原文出自 http://hilbert-space.de/?p=135
While laying out a PCB for my SWP reader project I realized that I haven’t ever tested the ISO-7816 (aka contact) interface yet. I probably forgot that because it’s not all that difficult and not that interesting, but I’d rather see it working before I order PCBs.
So I spend an hour or two in the internet looking for inspiration how other people did it. There are lots of specialized chips for this purpose out there, but sourcing is always a problem and since it’s “just” a simple serial interface I was more interested in a simple hack that will work.
Turns out there are a lot of simple SIM/Smart-card readers out there that just do this, and they pretty much all look like this:
Here Q1 is running as a open collector driver with R1 as a pull-up resistor. This transistor will invert the signal, that’s why there is an additional inverter A1 in front of the base. R2 and C1 are the usual base-resistor and speed-up capacitor.
You’ll find variations of this basic circuit all over the net. Sometimes they omit the speed-up capacitor, sometimes you find buffers in the RX-UART path, but that’s it basically.
I heated up my soldering iron and gave this circuit a test drive, and lo and behold: It works as expected (aka good enough in practice).
So problem solved, move on.
Not so. In the middle of the night it came to me, that almost the entire circuit is unnecessary. What does it really do? On the Q1 collector we see a replica of the TX-UART signal. The SIM card IO pin (which is just an open collector IO-pin) is able to pull the signal down at will without causing a short to TX-UART.
RX-UART picks up this signal and echoes back either what comes from TX-UART or from IO. Neither pin is pulling up the signal, that’s what R1 is doing.
So how about this:
It’s working just the same, just faster and with less parts.
In case that TX-UART is transmitting, and IO is listening the singal will just pass R1. If TX-UART stops transmitting the UART will go into idle-state (logic high). This effectively ties R1 to VCC and we have exactly the same behaviour as with the more “complex” circuit.
If the SIM transmit something SIM-IO just pulls the line down to ground. A bit of current will flow out of TX-UART, but that’s fine. Compared to drive a LED from a GPIO pin that’s nothing.

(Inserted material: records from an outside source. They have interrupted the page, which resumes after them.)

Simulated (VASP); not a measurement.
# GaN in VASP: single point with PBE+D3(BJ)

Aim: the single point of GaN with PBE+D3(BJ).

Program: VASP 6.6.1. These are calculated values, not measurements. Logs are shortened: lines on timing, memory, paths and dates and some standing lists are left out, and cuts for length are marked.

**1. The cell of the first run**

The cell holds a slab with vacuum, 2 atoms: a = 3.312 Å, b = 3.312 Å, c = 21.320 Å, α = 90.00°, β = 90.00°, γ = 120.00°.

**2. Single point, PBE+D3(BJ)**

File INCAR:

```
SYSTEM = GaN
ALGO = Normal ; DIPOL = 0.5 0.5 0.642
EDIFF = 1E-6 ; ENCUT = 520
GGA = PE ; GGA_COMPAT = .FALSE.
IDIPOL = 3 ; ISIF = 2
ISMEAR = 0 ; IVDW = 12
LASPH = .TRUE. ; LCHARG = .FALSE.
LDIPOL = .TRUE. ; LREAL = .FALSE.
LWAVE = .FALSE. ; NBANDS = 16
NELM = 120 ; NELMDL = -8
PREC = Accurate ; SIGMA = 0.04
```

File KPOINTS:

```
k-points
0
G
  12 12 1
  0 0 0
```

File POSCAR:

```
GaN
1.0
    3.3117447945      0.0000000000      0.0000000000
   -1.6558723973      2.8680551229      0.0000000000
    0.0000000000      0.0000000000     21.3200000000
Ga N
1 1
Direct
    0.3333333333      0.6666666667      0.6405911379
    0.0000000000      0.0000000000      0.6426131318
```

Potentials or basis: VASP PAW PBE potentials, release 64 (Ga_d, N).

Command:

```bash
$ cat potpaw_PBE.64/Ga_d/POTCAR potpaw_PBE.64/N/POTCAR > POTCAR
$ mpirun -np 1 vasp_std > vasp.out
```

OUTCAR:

If you feel inspired to try this out, here is a short how-to:
- Configure the UART on the micro-controller side for 9600 baud, 8 data bits, two stop-bits and even parity.
- Power the SIM VCC pin, have reset low.
- Apply a clock signal 372 times the UART baud-rate: 3.57 Mhz.
- Wait a little for the SIM/SmartCard to stabilize.
- Raise the reset line to taking the SIM-card out of reset.
And then watch the Answer to Rest (ATR) signature arriving at your micro-controller UART-RX pin. You’re now ready to implement the ISO7816-3 T=0 or T=1 protocol and do some real data-exchange. With practically any micro-controller and just a simple resistor.
Oh, by the way. You’re allowed to let the IO pin of the SIM to pull down up to 500µA, so if you get problems with stray capacitance just lower R1. Minimum values are:
- 3.6k for 1.8V supply
- 6.6k for 3.3V supply
- 10k for 5V supply.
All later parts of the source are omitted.